The Japanese Yen heads into the end of 2016 trading near multi-year highs versus the US Dollar, and economic developments suggest the JPY may finally break the ¥100 level before the year is through. Continued inaction from both the Bank of Japan and the US Federal Reserve represents the biggest risk to the USD/JPY exchange rate. Other key risks are the rise of trade protectionism and financial market volatility. And indeed, the status quo suggests the USD/JPY will likely fall further until we see major changes.

Year of “Great Divergence” Proves a Big Disappointment, Yen Rallies Accordingly

It was supposed to be the year of “the great divergence” in monetary policy as the US Federal Reserve would raise interest rates while the Bank of Japan and other global counterparts went in the opposite direction. Suffice it to say the Fed did not hold up its end of the bargain—it hiked rates once at the end of 2015 but failed to match market expectations for further moves through 2016. This fact helps explain why the US Dollar posted its worst nine-month performance versus the JPY since the Global Financial Crisis. And indeed, comparable disappointments from the Bank of Japan put further downward pressure on the yield-sensitive USD/JPY exchange rate.

The Bank of Japan started the year in fairly dramatic fashion as it cut its benchmark interest rate into negative territory, but the BoJ went on to disappoint those looking for further monetary policy easing through the rest of the year. This fact is especially surprising given that National Japanese Consumer Price Index inflation figures showed the country re-entered deflation through the first quarter. It was almost humorous to note the Bank of Japan forecasted inflation would hit 1.7 percent in 2017 while the median private forecast pointed to 0.9 percent growth. Officials finally posted a dramatic cut in inflation and growth forecasts at their July meeting, and further policy easing seemed inevitable.

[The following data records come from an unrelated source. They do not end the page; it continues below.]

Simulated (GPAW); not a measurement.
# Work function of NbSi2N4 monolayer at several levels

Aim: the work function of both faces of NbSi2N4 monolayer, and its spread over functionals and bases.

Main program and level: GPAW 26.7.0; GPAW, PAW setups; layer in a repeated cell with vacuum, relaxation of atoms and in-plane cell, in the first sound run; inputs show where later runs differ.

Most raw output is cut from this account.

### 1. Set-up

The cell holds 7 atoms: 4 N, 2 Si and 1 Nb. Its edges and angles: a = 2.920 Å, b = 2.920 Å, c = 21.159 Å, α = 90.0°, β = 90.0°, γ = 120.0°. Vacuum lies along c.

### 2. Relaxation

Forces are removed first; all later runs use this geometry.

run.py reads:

Yet the BoJ would not meet market expectations for a straightforward reason: negative interest rates were producing unwanted side effects and aggressive QQE policy left the bank with little scope for further asset purchases. Kuroda eventually introduced two modest policy changes at the bank’s September meeting—the BoJ would raise its inflation target above 2.0 percent and put a ceiling on 10-year Japanese Government Bond yields. The first seems unlikely to have any real difference on market expectations given that the BoJ has thus far proven unable to achieve its existing inflation target. The second was a bit more ambiguous as the BoJ theoretically committed to unlimited QQE purchases if yields approached the stated ceiling. JGB yields are nonetheless below the official ceiling and the statement effectively calls for unchanged policy through the foreseeable future. We thus enter the final quarter of 2016 with the status quo firmly intact, and this favors a continuation of USD/JPY declines.

Politics to the Fore Ahead of United States’ Presidential Elections

One typical risk to betting on the Yen (betting against USD/JPY) is Ministry of Finance intervention, and that seems an especially big risk as the USD/JPY approaches ¥100 .Yet obvious international political pressure may limit the MoF’s ability to make a substantive difference in the currency’s trend.

Japan stands to gain if the United States’ Congress and President approve the much-heralded Trans-Pacific Partnership (TPP) trade agreement. Anti-trade sentiment has nonetheless come to the fore ahead of the US Presidential Elections in November, and ratification of the TPP is far from certain. Aggressive currency manipulation from the Japanese Government could further raise the ire of the US politicians and effectively kill the TPP in its tracks. The Japanese MoF has certainly warned it could intervene if the Yen continues to strengthen, but these political calculations make those threats considerably less credible. Failure to act would clear the USD/JPY to break and stay below ¥100.

Will Markets Cooperate with the Japanese Yen?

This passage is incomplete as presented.